President Donald Trump signed an order Thursday that paves the way for imposing tariffs on as much as $60 billion worth of Chinese imports to punish Beijing for what he said is the theft of American technology and Chinese pressure on U.S. companies to hand it over.
“It is the largest deficit of any country in the history of our world,” Trump said of the U.S.-China trade imbalance, blaming it for lost American jobs.
He said his action would make the country stronger and richer.
China has already warned that it will take “all necessary measures” to defend itself, raising the prospect of a trade war between the world’s two biggest economies.
The White House said Thursday that Trump would direct the Office of the U.S. Trade Representative to publish a list of proposed tariffs for public comment within 15 days. USTR has already identified potential targets: 1,300 product lines worth about $48 billion. The president is also asking Treasury Secretary Steven Mnuchin to come up with a list of restrictions on Chinese investment.

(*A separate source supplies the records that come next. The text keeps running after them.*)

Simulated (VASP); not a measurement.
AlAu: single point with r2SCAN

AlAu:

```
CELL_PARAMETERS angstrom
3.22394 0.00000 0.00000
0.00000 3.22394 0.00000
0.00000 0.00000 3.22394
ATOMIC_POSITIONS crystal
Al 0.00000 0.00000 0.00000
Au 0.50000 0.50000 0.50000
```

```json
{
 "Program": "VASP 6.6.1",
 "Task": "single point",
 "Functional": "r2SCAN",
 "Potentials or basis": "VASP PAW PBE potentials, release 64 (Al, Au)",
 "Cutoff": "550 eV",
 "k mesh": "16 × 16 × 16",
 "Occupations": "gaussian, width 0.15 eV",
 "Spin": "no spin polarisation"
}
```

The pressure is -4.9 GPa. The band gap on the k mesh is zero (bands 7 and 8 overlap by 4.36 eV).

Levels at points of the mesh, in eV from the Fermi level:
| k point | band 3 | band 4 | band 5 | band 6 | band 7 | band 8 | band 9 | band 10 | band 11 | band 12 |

Financial markets skidded Thursday on the risk of growing commercial conflict between the U.S. and China and the possibility that China will impose retaliatory tariffs on U.S. products. Dozens of industry groups sent a letter last weekend to Trump warning that “the imposition of sweeping tariffs would trigger a chain reaction of negative consequences for the U.S. economy, provoking retaliation; stifling U.S. agriculture, goods, and services exports, and raising costs for businesses and consumers.”
The administration moves on Thursday mark the end of a seven-month U.S. investigation into the hardball tactics China has used to challenge U.S. supremacy in technology, including, the U.S. says, dispatching hackers to steal commercial secrets and demanding that U.S. companies hand over trade secrets in exchange for access to the Chinese market. The administration argues that years of negotiations with China have failed to produce results.
“It could be a watershed moment,” said Stephen Ezell, vice president of global innovation policy at the Information Technology & Innovation Foundation, a think tank. “The Trump administration’s decision to go down this path is illustrative that previous strategies have not borne the hoped-for fruit.”
Business groups mostly agree that something needs to be done about China’s aggressive push in technology — but they worry that China will retaliate by targeting U.S. exports of aircraft, soybeans and other products and start a tit-for-tat trade war of escalating sanctions between the world’s two biggest economies.
“The sanctions are a very big deal,” says Mary Lovely, a Syracuse University economist and senior fellow at the Peterson Institute for International Economics. “The Chinese see them as a major threat and do not want a costly trade war.”
Chinese officials warned of potential retaliation and expressed hopes that the U.S. would avoid taking actions that would hurt both countries.
“China will not sit idly to see its legitimate rights damaged and must take all necessary measures to resolutely defend its legitimate rights,” the Commerce Ministry in Beijing said in a statement on its website.
The move against China comes just as the United States prepares to impose tariffs of 25 percent on imported steel and 10 percent on aluminum — sanctions that are meant to hit China for flooding the world with cheap steel and aluminum but will likely fall hardest on U.S. allies like South Korea and Brazil because they ship more of the metals to the United States.
Trump campaigned on promises to bring down America’s massive trade deficit — $566 billion last year — by rewriting trade agreements and cracking down on what he called abusive commercial practices by U.S. trading partners. But he was slow to turn rhetoric to action. In January, he imposed tariffs on imported solar panels and washing machines. Then he unveiled the steel and aluminum tariffs, saying reliance on imported metals jeopardizes U.S. national security.
To target China, Trump has dusted off a Cold War weapon for trade disputes: Section 301 of the U.S. Trade Act of 1974, which lets the president unilaterally impose tariffs. It was meant for a world in which large swaths of global commerce were not covered by trade agreements. With the arrival in 1995 of the World Trade Organization, which polices global trade, Section 301 fell largely into disuse.
At first it looked like Trump and Chinese President Xi Jinping were going to get along fine. They enjoyed an amiable summit nearly a year ago at Trump’s Mar-a-Lago resort in Florida. But America’s longstanding complaints about Chinese economic practices continued to simmer, and it became more and more apparent that the U.S. investigation into China’s technology policies was going to end in trade sanctions.
Chinese Premier Li Keqiang this week urged Washington to act “rationally” and promised to open China up to more foreign products and investment. “China has been trying to cool things down for weeks. They have offered concessions,” Lovely says. “Nothing seems to cool the fire. I fear they will take a hard line now that their efforts have been rebuffed. ... China cannot appear subservient to the U.S.”